The dominant measurement result should be 001 (reading the classical bits in order). Converting this to a phase:

def bitstring_to_phase(bitstring):
    """
    Convert a measured bitstring to the estimated phase theta in [0, 1).
    The first bit is the most significant bit of the binary fraction.
    """
    n = len(bitstring)
    value = 0
    for i, bit in enumerate(bitstring):
        value += int(bit) * (2 ** -(i + 1))
    return value

# Most likely measurement
top_result = max(counts, key=counts.get)
estimated_phase = bitstring_to_phase(top_result)
print(f"Measured bitstring: {top_result}")
print(f"Estimated phase:    {estimated_phase:.4f}")
print(f"True phase (1/8):   {0.125:.4f}")
# Output:
# Measured bitstring: 001
# Estimated phase:    0.1250
# True phase (1/8):   0.1250

The bitstring 001 means 0/2 + 0/4 + 1/8 = 0.125, which is an exact match because 1/8 is exactly representable in 3 binary digits.

Precision and Ancilla Count

The number of ancilla qubits n determines both precision and circuit depth:

Ancilla qubits	Phase precision	Max error
3	1/8 = 0.125	0.0625
4	1/16 = 0.0625	0.03125
8	1/256	~0.004
12	1/4096	~0.0002

For chemistry applications, you typically need 10 to 20 ancilla qubits to recover energies in chemical accuracy (1 kcal/mol ~ 1.6 mHartree). More ancilla also means more controlled-U gates, which are often expensive to decompose.

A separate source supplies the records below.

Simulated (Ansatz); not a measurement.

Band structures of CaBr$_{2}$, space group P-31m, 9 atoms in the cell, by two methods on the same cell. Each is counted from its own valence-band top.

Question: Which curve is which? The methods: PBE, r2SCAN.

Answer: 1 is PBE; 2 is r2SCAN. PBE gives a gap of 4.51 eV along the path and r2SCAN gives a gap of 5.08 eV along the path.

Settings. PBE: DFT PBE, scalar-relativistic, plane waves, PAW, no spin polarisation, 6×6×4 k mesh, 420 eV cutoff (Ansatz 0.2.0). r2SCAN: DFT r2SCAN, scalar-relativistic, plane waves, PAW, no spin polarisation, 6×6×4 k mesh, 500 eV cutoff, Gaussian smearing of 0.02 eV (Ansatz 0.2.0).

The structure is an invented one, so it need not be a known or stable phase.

If the phase is not exactly representable in n bits, the measurement outcome is probabilistic across neighboring binary fractions. The inverse QFT concentrates probability mass on the two nearest representable fractions.

Running on Statevector Simulator

For exact amplitudes without shot noise, use the statevector simulator:

from qiskit_aer import AerSimulator
from qiskit import transpile

# Build without measurements for statevector
def build_qpe_no_measure(n_ancilla=3):
    qc = QuantumCircuit(n_ancilla + 1)
    qc.x(0)
    for k in range(1, n_ancilla + 1):
        qc.h(k)
    for k in range(1, n_ancilla + 1):
        power = 2 ** (k - 1)
        angle = power * np.pi / 4
        qc.cp(angle, k, 0)
    qft_inv = QFT(n_ancilla, inverse=True)
    qc.append(qft_inv, range(1, n_ancilla + 1))
    qc.save_statevector()
    return qc

sv_sim = AerSimulator(method="statevector")
qc_sv = build_qpe_no_measure()
result = sv_sim.run(transpile(qc_sv, sv_sim)).result()
sv = result.get_statevector()

# Print the probability of each ancilla state (summed over target qubit).
# In Qiskit's statevector, qubit 0 is the LSB of the index.
# Qubit 0 is the target; qubits 1..n_ancilla are the ancilla.
# ancilla_idx = idx >> 1 gives bits from position 1 onward (qubits 1,2,3).
# The measurement maps qubit k -> creg[k-1], so creg[0]=qubit1 is the LSB
# of the printed bitstring. Reverse ancilla_idx bits to get measurement order.
import numpy as np
n_ancilla = 3
probs = np.abs(sv.data) ** 2
print("Ancilla state probabilities (ancilla is upper register):")
for ancilla_idx in range(2 ** n_ancilla):
    prob_state = sum(probs[(ancilla_idx << 1) | q0] for q0 in [0, 1])
    if prob_state > 0.001:
        # Convert ancilla_idx to measurement bitstring: bit 0 of ancilla_idx
        # corresponds to qubit 1 = creg[0] (LSB of bitstring).
        meas_bits = format(ancilla_idx, f"0{n_ancilla}b")[::-1]
        print(f"  |{meas_bits}> : {prob_state:.4f}")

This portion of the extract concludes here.